In 1877, the American Bell Telephone Company, named after Alexander Graham Bell, opened the first telephone exchange in New Haven, Connecticut. Within a few years local exchange companies were established in every major city in the United States. Use of the Bell System name initially referred to those early telephone franchises and eventually comprised all telephone companies owned by American Telephone & Telegraph, referred to internally as Bell Operating Companies, or "BOCs".
In 1899, American Telephone & Telegraph (AT&T) acquired the assets of its parent, the American Bell Telephone Company. Originally American Bell had created AT&T to provide long distance calls between New York and Chicago and beyond. AT&T became the parent of American Bell, and thus the head of the Bell System, because regulatory and tax rules were leaner in New York than in Boston, where American Bell was headquartered. Later, the Bell System and its moniker "Ma Bell" became a term that referred generally to all AT&T companies of which there were four major divisions:
In 1913, under AT&T ownership, the Bell System became a government sanctioned monopoly following a government anti-trust suit and the Kingsbury Commitment. After 1934, AT&T was regulated by the Federal Communication Commission (FCC). Proliferation of the telephone allowed the company to become the largest corporation in the world until its dismantling by the United States Department of Justice in 1984, at which time the Bell System ceased to exist.

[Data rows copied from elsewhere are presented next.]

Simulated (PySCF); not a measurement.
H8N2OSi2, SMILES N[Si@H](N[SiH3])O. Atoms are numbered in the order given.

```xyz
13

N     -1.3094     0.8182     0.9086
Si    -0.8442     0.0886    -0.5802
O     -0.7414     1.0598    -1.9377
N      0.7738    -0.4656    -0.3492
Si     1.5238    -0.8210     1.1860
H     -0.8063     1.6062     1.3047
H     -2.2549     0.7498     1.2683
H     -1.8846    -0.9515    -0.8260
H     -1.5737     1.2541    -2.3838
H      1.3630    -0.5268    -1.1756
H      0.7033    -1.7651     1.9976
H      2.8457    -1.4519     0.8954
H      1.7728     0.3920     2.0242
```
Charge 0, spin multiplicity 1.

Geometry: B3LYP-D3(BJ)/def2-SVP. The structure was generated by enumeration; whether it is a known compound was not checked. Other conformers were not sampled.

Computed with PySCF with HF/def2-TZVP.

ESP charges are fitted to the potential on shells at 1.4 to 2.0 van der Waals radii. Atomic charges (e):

Receiving a U.S. patent for the invention of the telephone on March 7, 1876, Alexander Graham Bell formed the Bell Telephone Company in 1877, which in 1885 became AT&T When Bell's original patent expired 15 years later in 1894, the telephone market opened to competition and 6,000 new telephone carriers started while the Bell Telephone company took a significant financial downturn.
On April 30, 1907, Theodore Newton Vail returned as President of AT&T. Vail believed in the superiority of one phone system and AT&T adopted the slogan "One Policy, One System, Universal Service." This would be the company's philosophy for the next 70 years.
Under Vail, AT&T began buying up many of the smaller telephone companies including Western Union telegraph. Anxious to avoid action from government antitrust suits, AT&T and the federal government entered into an agreement known as the Kingsbury Commitment.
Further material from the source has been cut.